By SHARON THEIMER, Associated Press WriterFri Oct 3, 3:08 PM ET
Joe Six-Pack is somewhere out there on the campaign trail, coveted and courted by the presidential candidates. He is the electorate, reduced to one guy. He would be really interesting to talk to if we could only find him. Nobody ever seems to say what he looks like or where he is, exactly.
Rumor has it he is, um, a he. The "Joe" is probably a dead giveaway, though Sarah Palin has referred to putting "government back on the side of the people of Joe Six-Pack like me." He probably wears a shirt with a blue collar and lives someplace on Main Street, or at least sometimes goes to Main Street, perhaps to pick up a six-pack.
He likely drinks that six-pack at his kitchen table, where, if he's still married, he and his wife, Soccer Mom, talk about how it feels to personify Middle America and how Washington insiders are out of touch.
But at least they're better off than Six-Pack's cousin, Joe Lunchbucket, a working stiff who has to pack his own lunch and can't even afford beer. Nobody seems to mention him much.
Another prominent resident of their town, Small Business Owner, has it tough, too. To be honest, these days even the guy in the McMansion one subdivision over, White-Collar Elite, faces hardships. He could get laid off anytime. When it comes to heavy mortgages, high gas prices and the other weighty issues of our time, he's starting to look an awful lot like Joe Six-Pack, even if his shirt is a different color.
Fact is, Joe Six-Pack knows a lot of so-called blue-collar types — plumbers, electricians, truck drivers, the guy who owns the local car-repair shop — who make more money than White-Collar Elite. In fact, if you catch them after they've taken off their white or blue collars and put on t-shirts to go watch football, they're awfully hard to tell apart.

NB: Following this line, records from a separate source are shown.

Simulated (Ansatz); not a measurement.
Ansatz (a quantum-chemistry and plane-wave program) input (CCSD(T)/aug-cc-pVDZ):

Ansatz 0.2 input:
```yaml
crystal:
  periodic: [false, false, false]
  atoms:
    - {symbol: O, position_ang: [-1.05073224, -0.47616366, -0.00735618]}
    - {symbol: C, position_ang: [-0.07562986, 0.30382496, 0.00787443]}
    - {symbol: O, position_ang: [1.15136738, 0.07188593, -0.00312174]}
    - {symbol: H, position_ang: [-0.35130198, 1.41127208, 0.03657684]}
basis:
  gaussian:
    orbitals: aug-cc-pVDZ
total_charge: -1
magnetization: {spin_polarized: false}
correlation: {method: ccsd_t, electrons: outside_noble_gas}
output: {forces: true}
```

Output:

Still, Joe Six-Pack is the one the politicians seem to like best. It is generally understood that he is a heckuva nice guy. He drinks, but he never drinks and drives. When he does drive, he would be the last person to tailgate or cut anybody off in traffic. He just Wants What is Best for America.
Maybe the reason Joe Six-Pack sounds so good is that he doesn't exist.
Tagging voters with cliches simplifies them to the point of caricature — and is far removed from reality. People are more complicated than that, whether their employment status is classified as blue-collar, white-collar, retired, self-employed or unemployed. However pollsters might slice and dice the public, there is no Everyman. Thank goodness. That's one of the things that makes the two-year journey to the election interesting.
I grew up in a blue-collar family. My father's name isn't Joe and he doesn't drink beer. Never has. Can't stand the stuff. My mother was a "stay-at-home mom" and didn't go back to work until my brothers and I were teenagers. She wasn't a "soccer mom" or a "hockey mom." Those sports were expensive, too expensive.
My mother did pack my father's lunch each day, and later on, when she went back to work, my father used to pack hers. Did that make either of them "Joe Lunchbucket?" Now that they're retired, what are they? Just what they've always been: People who know the score and have their own opinions about politics and policy, none of which fits the candidates' cliches.
Back when I was a reporter in Wisconsin, I remember getting dispatched to one of President Clinton's speeches to ask voters "in the Heartland" about their views on his impeachment proceedings.
Democrats and Republicans on the talk shows had already offered their caricatures of the average person's opinion. But the people I spoke to — Democrats, Republicans, independent or indifferent — all had nuanced views on the impeachment. They weren't simply pro or con. And I'll bet if I had asked whether they thought of themselves as Joe Six-Pack, Soccer Mom, Main Street or any of the other categories, the answer would have been none of the above.
There used to be a feature on one of the network new shows in which a correspondent picked a spot on the map, went there, closed his eyes and pointed to a name at random in the phonebook. The theme was that everybody has a story, everyone was interesting. No one was the same. And whether the reporter went to small towns, large cities or a lonely house in the countryside, no one was a stereotype.
Yet politicians never seem to see that. Pandering politicians are as old as politics. The idea seems to be that claiming kinship with this or that voting bloc is enough to win that bloc over.
Will the mythical Joe Six-Pack swing this election to one candidate or the other? Remains to be seen. Besides, what I really want to know, if there truly is a Joe Six-Pack out there somewhere: Is he single?